Aaaaannnnnd now I know why everyone who loved Pratchett before Dodger came out was less than impressed by that book. It's like a completely different person wrote these books. I waited so long to read any Discworld books because I had a strong suspicion I would be hooked. Yet I felt like I could no longer go on as a lover of fantasy, particularly British fantasy, without reading at least the four Tiffany Aching books: The Wee Free Men, A Hat Full of Sky, Wintersmith, and I Shall Wear Midnight. The Summer Series Challenge was the perfect kick in the pants I needed to get this done.
I'm going to do something a little different and not give my thoughts on each book, but instead talk about what I loved of the series as a whole.
Tiffany: I think you should be proud of not being worse than just deeply introverted and socially maladjusted. This was said by an enemy of Tiffany, an enemy trying to convince her to give up. Yet the words are not untrue. Sometimes the truth has more power, and this does describe Tiffany well. She is a girl who would be described as awkward, often invisible in plain sight, one who thinks and watches, and only speaks when necessary. Man can I relate to her and how her mind works, which helped to suck me into the story from the beginning. Watching her grow up and come into her own, accepting who she was and owning it over the course of the four novels was a delight.

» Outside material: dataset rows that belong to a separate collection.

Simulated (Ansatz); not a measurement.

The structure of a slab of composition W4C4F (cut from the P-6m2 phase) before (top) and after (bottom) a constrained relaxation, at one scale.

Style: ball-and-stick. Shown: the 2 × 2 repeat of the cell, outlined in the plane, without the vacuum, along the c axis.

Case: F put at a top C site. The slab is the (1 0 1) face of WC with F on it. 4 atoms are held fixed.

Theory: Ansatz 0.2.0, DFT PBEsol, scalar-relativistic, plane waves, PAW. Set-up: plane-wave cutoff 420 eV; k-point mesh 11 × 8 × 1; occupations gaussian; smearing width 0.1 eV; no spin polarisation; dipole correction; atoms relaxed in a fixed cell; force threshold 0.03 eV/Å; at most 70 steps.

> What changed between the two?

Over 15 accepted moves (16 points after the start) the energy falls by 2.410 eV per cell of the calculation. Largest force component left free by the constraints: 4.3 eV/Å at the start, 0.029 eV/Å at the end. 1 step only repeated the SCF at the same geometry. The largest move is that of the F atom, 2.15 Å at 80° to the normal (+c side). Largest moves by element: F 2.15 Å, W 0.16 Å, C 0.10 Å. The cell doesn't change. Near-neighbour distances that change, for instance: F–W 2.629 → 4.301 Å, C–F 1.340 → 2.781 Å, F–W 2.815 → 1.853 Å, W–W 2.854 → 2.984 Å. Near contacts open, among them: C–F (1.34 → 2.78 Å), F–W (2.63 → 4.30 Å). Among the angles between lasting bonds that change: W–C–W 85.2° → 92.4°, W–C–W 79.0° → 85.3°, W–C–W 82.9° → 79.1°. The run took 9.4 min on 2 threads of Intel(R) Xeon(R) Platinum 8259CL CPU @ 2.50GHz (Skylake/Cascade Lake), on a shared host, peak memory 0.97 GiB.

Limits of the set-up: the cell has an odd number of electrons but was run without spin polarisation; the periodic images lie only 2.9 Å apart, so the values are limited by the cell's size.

The Nac Mac Feegle: The Nac Mac Feegle are the most dangerous of the fairy races, particularly when drunk. They love drinking, fighting, and stealing, and will in fact steal anything that is not nailed down. If it is nailed down, they wills teal the nails as well. I'm probably not supposed to think they're adorable. They would hate that. I can't help it. Everything about their cursing, drinking, fighting, stealing ways makes me want to pat them on their little heads. When they are at their most fiercely aggressive I want to scoop them up and hug them. I'm sure they would appreciate this about as much as my son does when I do it to him. They are an integral part of Tiffany's story in addition to being comic relief and adorable. Who she is is very much tied in with the Nac Mac Feegle. Rob Anybody, the leader, is a ferocious protector of Tiffany and is a major player in shaping who she becomes as the series progresses.
Roland: Admittedly-and it took some admitting-he was a lot less of a twit than he had been. On the other hand, there had been such a lot of twit to begin with. Roland is rescued by Tiffany in book one, but because he is older and trained to fight everyone assumes it happened the other way around. Tiffany allows them to believe this. Roland allows them to believe this, but much to his credit he is not entirely comfortable with it. Which is surprising because when we first meet him Roland really is a twit. But he grows through the books, even if he sometimes still does twitty things. I also liked the realistic development of the relationship between Tiffany and him. I like how Pratchett played with the reader's expectations here.
The Older Witches (particularly Granny Weatherwax): These are true mentors. They don't teach. They don't instruct. They watch and let the younger witches learn. Granny Weatherwax is like that teacher you always wanted to impress, but who didn't impress easily, and when she was impressed it was hard to tell. I like how she's more than a little ruthless too. She is unwilling to bend rules, even for Tiffany, who she likes very much. She gives advice and lets Tiffany do her own thing, but is not gong to bend the rules of the universe to save her or get her out of trouble. She lets her live with the consequences and does not treat her like a special snowflake (even if she literally is one at one point). How refreshing.
Preston: For reasons.
The Writing: These books are clever and oh so humorous. They are not laugh out loud funny (okay-maybe occasionally). It is more the sort of humor that has you smirking as you read. It is subtle and tongue-in-cheek. I love this sort of understated humor. The stories of magic, fights with monsters, love, reconciliation, friendship, and family told within the pages of the four books are fun and fast paced yet also filled with heart and soul. I flagged so many pages when I was reading. So many fun quotes, so much wisdom, so much humor, so much great figurative language. I am in awe.